Artificial intelligent assistant

monogamous

monogamous, a.
  (məˈnɒgəməs)
  [f. eccl.L. monogam-us (a. Gr. µονόγαµος marrying only once, f. µόνο-ς mono- + γάµος marriage) + -ous. Cf. F. monogame.]
  1. Of persons: Practising monogamy. a. Having or permitted to have only one living and undivorced husband or wife at one time: opposed to bigamous or polygamous. b. Refraining or debarred from remarriage after the death of the first spouse: opposed to digamous.

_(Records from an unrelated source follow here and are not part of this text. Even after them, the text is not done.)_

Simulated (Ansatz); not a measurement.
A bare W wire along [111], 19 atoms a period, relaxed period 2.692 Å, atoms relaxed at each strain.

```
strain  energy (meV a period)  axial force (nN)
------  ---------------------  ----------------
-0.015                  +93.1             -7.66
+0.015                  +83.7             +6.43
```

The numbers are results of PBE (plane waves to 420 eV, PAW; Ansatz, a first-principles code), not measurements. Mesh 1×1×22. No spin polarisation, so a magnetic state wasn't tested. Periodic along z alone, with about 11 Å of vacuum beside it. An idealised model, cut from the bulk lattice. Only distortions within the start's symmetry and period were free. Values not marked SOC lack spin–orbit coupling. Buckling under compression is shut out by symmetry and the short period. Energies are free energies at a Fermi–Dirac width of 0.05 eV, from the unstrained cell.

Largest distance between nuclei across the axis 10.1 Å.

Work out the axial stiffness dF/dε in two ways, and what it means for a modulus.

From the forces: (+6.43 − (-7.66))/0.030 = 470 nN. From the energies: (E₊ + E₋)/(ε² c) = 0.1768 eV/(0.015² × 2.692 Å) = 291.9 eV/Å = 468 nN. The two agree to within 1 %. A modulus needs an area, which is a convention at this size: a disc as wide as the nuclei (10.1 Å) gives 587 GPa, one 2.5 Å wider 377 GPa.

1798 Malthus Popul. (1817) I. 216 The number of people increased in a fourfold ratio by polygamy, to what it is in those countries that are monogamous. 1828–32 Webster, Monogamous, having one wife only and not permitted to marry a second. 1865 W. G. Palgrave Arabia I. 295 A faithful and (though wealthy) a monogamous husband.

  2. Zool. Of animals, esp. applied to birds: Pairing with only one male or female, either for the breeding season, or for life.

1770 G. White Selborne, To Pennant xxix, Among the monogamous birds several are to be found, after pairing-time, single, and of each sex. 1830 ‘B. Moubray’ Dom. Poultry (ed. 6) 141 The pigeon is monogamous, that is, the male attaches and confines himself to one female, and the attachment is reciprocal. 1835 Kirby Hab. & Inst. Anim. xxi. II. 384 Both sexes [of these fishes], for they are monogamous, watch and defend them [sc. their eggs] till the young come forth. 1835–6 Owen in Todd's Cycl. Anat. I. 267/1 All the Birds of Prey..are monogamous. 1871 Darwin Desc. Man. II. xx. 361 Several kinds, as some of the Indian and American monkeys, are strictly monogamous, and associate all the year round with their wives. 1880 Günther Fishes xii. 178 Some Teleostei..are monogamous.

  3. Bot. Belonging to the Linnæan order Monogamia.

1821 tr. Decandolle & Sprengel's Elem. Philos. Plants ii. ii. 94 The Linnæan Monogamous plants. 1856 [see monogamic a. 2]. 1891 in Syd. Soc. Lex.


  4. Of or pertaining to monogamy.

1882 Baber in Roy. Geog. Soc., Suppl. Papers I. i. 97 A European..whose personal conviction..is strictly monogamous. 1878 Lecky Eng. in 18th C. (1883) I. 495 Perpetual monogamous attachments would always be the most common. 1884 Century Mag. XXVIII. 621 The monogamous family, formed by the union of one woman with one man. 1885 J. G. Bertram British Alm. Comp. 77 The grouse..[is] a bird of strictly monogamous habits. 1895 ‘G. Paston’ Stud. Prejudices vii, Monogamous marriage.

  Hence moˈnogamously adv.; moˈnogamousness.

1875 Echo 3 July 1/3 There are in this country..500,000 women who cannot possibly be monogamously married. 1946 Koestler Thieves in Night ii. iv. 170 There remains the tyranny of monogamousness.